Think about this, right? I don’t have kids at present, although I would like some. Saturday I did a 5K fun run and I go to this brewery afterwards. I see this adorable little two year-old, OK? He’s got two toy race cars and he’s racing and crashing them. Cute kid. Now, I could see this and rush home and tell my wife “We’re doing this thing right now!” That’s short-term decision-making, and it makes sense on one level. On another, it ignores a bunch of other long-term constructs. Now, my future children have little to do with your widgets company, but sometimes personal examples help.

I’ve written a lot here about decision-making process, so now I’ll turn it over to you: what have you seen be effective? How can companies and individual leaders get better at this?

Ted Bauer

3 Comments

  1. “Groups create so many problems around priorities, decision-making process, incentives, the ability of one person to rise above, people skating on work, etc. that they’re almost a major hindrance on a lot of legitimately important projects.”

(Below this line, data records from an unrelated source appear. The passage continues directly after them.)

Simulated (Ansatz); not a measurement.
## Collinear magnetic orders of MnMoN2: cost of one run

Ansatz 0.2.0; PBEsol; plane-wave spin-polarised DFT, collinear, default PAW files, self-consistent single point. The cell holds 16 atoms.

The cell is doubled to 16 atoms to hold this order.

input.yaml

    Man…I’m taking a class right now with a ton of in-class group projects. A ton of *unanticipated* in-class group projects. They are the worst. Throw a bunch of people together, several of whom work in vastly different industries with widely varying roles, and try to get them to work together on something – it’s a good recipe for a hot mess.

    While the point of the class is to demonstrate that working together as a team is often more effective than going it alone – a principle I agree with – without the context of whose skills are best suited to handle certain project tasks and without time to define each person’s role in the group, it’s just not effective. I’m much happier when the instructor is just lecturing at us and I do the figuring-out on my own.

    • This is sadly often, uh, ahem… “life.”